PFD use in swift water environments

The following are a few notes regarding PFD use in swift water environments. They may help you in an overall assessment of your PPE and its suitability

QUICK RELEASE HARNESSES

The quick-release belts should be trimmed so that approximately 15cm of webbing protrudes from the cam. Longer belts will take much longer to release in gentle water conditions and may tangle with other fittings on your PFD. This presents a problem for those attempting to share this equipment.

It is well worth checking the quality of the quick release toggle as we have found the short cord inside some to be deficient. A valuable part of PPE drills should be practice finding and releasing the toggle until it becomes second nature. You may also have to release someone else’s toggle in an emergency. Be mindful of the additional complication when adding a throw line belt to your Kit; this has another release toggle; make sure this is always positioned off-centre to avoid confusion.

We have found that some PFD’s do not release as they should, even in quite powerful conditions. The cause would appear to be friction on the belt as it passes under the under the user’s arms. Some models enclose the moving belt within well positioned sleeves, some do not. The only way of guaranteeing function is through regular testing in the water.

When donning a PFD make sure it is the adjustment straps that influence its fit rather than any reliance on the releasable belt; otherwise it may ride up just at the wrong time!

COWSTAILS

Most cows’ tails are connected to the releasable belt by a “D” or “O” ring. It is important to check these to ensure that any joining weld is intact. If it is not, the cow’s tail can detach from the belt or inadvertently connect to one of the belt guide-loops.
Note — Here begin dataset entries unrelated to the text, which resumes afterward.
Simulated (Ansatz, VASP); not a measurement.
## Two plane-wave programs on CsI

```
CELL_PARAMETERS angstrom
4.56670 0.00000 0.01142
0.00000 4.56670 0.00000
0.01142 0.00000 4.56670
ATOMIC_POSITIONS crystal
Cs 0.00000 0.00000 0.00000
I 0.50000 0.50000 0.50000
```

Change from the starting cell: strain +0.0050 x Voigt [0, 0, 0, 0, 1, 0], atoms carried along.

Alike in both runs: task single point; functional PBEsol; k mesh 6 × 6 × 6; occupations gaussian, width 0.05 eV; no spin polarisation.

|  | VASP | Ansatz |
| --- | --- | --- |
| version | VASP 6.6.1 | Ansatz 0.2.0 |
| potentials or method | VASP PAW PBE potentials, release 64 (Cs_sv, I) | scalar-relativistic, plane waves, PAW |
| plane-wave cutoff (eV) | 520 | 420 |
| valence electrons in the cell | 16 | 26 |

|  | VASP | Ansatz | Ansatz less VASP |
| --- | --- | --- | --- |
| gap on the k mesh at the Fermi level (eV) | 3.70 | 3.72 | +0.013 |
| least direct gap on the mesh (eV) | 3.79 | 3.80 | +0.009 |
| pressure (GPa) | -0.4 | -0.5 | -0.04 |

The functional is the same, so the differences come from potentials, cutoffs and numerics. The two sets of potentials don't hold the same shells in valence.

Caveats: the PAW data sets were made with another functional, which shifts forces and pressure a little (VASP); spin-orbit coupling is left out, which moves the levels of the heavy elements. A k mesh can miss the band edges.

Some teams use an “O” ring without a cow’s tail (adding on where necessary for specific tasks); this works so long as karabiners are not inadvertently connected to the wrong part of the PFD in time critical situations.

KNIVES

It is well worth sourcing knives with a double release mechanism to reduce the chance of accidental release. The general consensus has moved away from any use of lanyards/retractable cords to connect the knife to the PFD due to the risks of injury. Avoid using them for general purpose tasks-they should be in perfect condition when you need them. Practice getting them out as part of basic PPE drills.

CROTCH STRAPS

These should only be used if they are needed. Some wearers will benefit from the additional means of preventing the PFD from riding up once they are in the water. The down-side of additional webbing systems is their snagging potential. Any loose webbing should be carefully stowed under the PFD.

 

BOUYANCY MATERIAL

We have found that some models of PFD are made of such thin material that the buoyancy foam inside is prone to miss-shape under the arms changing the fit during use.

SHOULDER STRAPS

Depending on the type of conditions you expect to encounter you may wish to consider shoulder straps with guaranteed strength. The webbing on some straps passes from the back to the front without a break making them much stronger. This means that in the event of an entrapment a person can be pulled upwards by these straps without risk of them breaking.

POCKETS

Some PFD’s on the market have two or more pockets. This means you can carry sufficient equipment for most operations without compromising swimming. You may wish to cram in slings, karabiners, light-sticks, first aid kit, etc.

BOAT COMPATIBILITY

Those spending the majority of time on powered craft may wish to re-assess their choice of PFD. Some operators avoid the use of cow’s tails (particularly if they are slack) to reduce the risk of entanglement with other fittings in the event of capsize. Knives and other projections should be minimised to make re-entry into a righted craft more achievable. “Vest” type PFD’s will make this operation easier.